Lawmakers consider bill making spoofing illegal
Some receive one a month, while others receive 10 a day. Despite the number, more and more people are receiving spam calls. A House committee held hearings on Tuesday regarding a bill that may slow down this number.
TOPEKA, Kan. (KSNT) – Some receive one a month, while others receive 10 a day. Despite the number, more and more people are receiving spam calls. A House committee held hearings on Tuesday regarding a bill that may slow down this number.
HB 2620 makes spoofing, or masking one’s phone number with one of a business, neighbor, or other local number to convince the recipient to answer, illegal.
Kristi Robuck of Topeka says she receives an average of 10 to 15 spam calls per day on her cell phone.
“There’s a lot of different ones out there,” Robuck said. “Some of them say they’re from the police department. It’s an ongoing issue.”
Many of these calls target the elderly, saying they are from the Social Security Administration and asking for money, Robuck said.
“What if it’s your grandmother? We have to protect the elderly, that’s all there is to it,” Robuck said. “My mother gets five to six calls on a rotary phone a day, and she just hangs up on them.”
The House Committee on Energy, Utilities and Telecommunications held hearings for this bill, which featured testimony by Attorney General Derek Schmidt and numerous law enforcement officers.

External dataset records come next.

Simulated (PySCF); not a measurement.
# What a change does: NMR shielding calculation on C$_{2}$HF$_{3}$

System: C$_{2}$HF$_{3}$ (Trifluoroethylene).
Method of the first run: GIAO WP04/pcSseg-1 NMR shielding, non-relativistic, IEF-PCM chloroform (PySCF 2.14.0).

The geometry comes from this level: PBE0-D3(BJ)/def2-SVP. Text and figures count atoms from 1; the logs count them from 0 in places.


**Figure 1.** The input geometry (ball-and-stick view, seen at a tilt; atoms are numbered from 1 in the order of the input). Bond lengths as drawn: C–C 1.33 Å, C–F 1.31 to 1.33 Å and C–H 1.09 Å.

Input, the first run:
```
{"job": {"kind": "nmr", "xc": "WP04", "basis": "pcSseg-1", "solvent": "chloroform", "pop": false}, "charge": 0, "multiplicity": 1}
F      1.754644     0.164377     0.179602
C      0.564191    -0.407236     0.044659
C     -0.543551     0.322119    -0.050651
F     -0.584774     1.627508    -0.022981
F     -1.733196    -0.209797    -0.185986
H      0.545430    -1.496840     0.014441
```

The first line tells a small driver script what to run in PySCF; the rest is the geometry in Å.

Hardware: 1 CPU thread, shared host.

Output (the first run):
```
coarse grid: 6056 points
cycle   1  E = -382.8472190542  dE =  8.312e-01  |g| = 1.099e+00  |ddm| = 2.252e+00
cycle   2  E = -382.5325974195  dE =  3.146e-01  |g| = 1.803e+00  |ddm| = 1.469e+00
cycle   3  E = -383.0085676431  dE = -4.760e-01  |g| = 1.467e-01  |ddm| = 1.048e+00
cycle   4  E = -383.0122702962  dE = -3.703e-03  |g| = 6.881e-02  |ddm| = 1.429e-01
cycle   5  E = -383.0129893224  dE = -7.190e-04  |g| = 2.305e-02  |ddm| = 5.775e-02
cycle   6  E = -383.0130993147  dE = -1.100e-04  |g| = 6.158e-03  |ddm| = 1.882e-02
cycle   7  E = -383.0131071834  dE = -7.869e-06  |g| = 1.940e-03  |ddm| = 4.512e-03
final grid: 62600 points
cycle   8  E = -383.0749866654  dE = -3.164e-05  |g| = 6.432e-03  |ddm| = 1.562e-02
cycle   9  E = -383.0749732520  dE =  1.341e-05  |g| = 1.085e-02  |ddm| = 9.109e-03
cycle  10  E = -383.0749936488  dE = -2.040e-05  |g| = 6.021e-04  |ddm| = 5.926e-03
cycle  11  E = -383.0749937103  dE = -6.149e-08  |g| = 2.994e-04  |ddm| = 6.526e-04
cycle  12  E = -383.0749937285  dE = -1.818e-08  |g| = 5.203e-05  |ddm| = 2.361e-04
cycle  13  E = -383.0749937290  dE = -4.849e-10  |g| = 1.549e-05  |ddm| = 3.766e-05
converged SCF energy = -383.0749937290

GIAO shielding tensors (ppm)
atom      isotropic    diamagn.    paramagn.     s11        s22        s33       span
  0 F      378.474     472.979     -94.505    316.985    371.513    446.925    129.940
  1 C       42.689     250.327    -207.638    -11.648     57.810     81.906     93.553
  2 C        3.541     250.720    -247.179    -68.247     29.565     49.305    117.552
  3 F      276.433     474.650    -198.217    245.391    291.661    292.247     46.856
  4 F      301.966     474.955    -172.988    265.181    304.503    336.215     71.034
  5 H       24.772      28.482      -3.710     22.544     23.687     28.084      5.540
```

“It’s rampant,” said Rep. Mark Schreiber (R-Emporia), vice-chair of the committee. “I don’t know of anybody that hasn’t received many of them and they want them to stop.”
The bill, if passed, would only prevent a small number of the spam calls Kansans receive, Schreiber said.
“It’s probably going to have a minor effect because a lot of the bad actors are from overseas and they (law enforcement)…can’t track them over there, unfortunately,” Schreiber said.
However, the bill could help in domestic violence cases where a person will spoof their partner to contact them, Schreiber said.
The committee will have a final say on the bill on Thursday, and will potentially pass it without any amendments, Schreiber said.
If it passes in the Senate, spoofers will receive a $10,000 fine per violation.